A bogus, sponsored ad on Facebook (FB) using Sen. Raffy Tulfo’s name to bait people into an online trading application scam has reappeared and continues to deceive netizens.
Its caption read: “Shock! The last thing anyone wanted to see about Raffy Tulfo happened this morning!”
The ad first appeared almost three months ago and was immediately denied by Sen. Tulfo. “Hindi nag-eendorso ng anumang cryptocurrency at trading platform si Sen. Tulfo, (Sen. Tulfo does not promote any cryptocurrency and trading platform), the senator’s official FB platform Raffy Tulfo in Action said on March 26.
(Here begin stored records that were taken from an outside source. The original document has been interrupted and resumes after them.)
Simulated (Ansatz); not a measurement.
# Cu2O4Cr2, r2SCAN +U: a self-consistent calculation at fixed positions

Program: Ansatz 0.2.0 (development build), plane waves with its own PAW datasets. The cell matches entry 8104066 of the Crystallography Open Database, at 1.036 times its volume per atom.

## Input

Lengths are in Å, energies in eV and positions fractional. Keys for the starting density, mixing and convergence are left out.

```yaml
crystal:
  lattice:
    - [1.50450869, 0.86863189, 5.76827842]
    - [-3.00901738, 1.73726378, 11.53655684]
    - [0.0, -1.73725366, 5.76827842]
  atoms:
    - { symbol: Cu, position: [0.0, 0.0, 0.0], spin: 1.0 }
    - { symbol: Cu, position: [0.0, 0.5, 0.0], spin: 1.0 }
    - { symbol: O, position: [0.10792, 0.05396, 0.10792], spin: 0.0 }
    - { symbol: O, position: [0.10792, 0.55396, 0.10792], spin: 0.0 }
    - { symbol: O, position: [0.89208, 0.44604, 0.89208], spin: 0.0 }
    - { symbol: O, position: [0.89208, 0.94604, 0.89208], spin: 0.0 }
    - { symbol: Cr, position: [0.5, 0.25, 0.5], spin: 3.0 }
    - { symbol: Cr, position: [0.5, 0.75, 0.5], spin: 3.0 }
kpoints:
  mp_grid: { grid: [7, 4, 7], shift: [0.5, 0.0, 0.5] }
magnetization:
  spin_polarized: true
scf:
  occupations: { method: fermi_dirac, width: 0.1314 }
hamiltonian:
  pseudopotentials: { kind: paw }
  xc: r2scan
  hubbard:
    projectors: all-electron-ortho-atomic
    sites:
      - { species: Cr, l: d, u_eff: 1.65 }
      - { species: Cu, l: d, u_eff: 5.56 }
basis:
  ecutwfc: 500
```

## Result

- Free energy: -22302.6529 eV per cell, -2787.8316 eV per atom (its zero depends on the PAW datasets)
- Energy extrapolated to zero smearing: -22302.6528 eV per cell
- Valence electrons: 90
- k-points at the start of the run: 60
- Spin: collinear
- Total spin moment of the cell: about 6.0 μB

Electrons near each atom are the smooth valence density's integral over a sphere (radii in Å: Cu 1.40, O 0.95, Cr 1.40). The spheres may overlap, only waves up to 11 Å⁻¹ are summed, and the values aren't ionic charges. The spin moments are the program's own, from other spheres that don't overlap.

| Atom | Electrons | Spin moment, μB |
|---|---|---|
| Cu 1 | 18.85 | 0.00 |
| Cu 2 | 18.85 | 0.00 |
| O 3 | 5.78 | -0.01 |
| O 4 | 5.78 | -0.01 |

The bogus post that carries a link to an impostor of online news site Inquirer.net, resurfaced early this month and VERA Files Viber misinformation tipline received a request to verify the ad.
Supposedly, Tulfo told talk show host Boy Abunda to invest in a trading platform called Quantum Ai.
“Inquirer.net did not post this story which is clearly intended to misinform and mislead the public,” Abel Ulanday, Inquirer.net Editor-in-Chief, told VERA Files Fact Check in response to another impostor site with an almost exact layout.
To hook people into reading, the fake Inquirer.net article claimed in its headline that the Bank of the Philippines sued Tulfo for remarks made on a TV program.
The article carried a screenshot of Abunda’s interview with then-senatorial candidate Tulfo on YouTube channel The Boy Abunda Talk, dated March 28, 2022.
FB page Nfgjdthgfxjyjh launched the bogus ad on FB, Instagram, FB Audience Network and Messenger from June 3 to 4, according to Meta’s Ad Library.
Nfgjdthgfxjyjh, which claims to be a clothing page, was created on May 31, 2024, according to its FB Page Transparency details.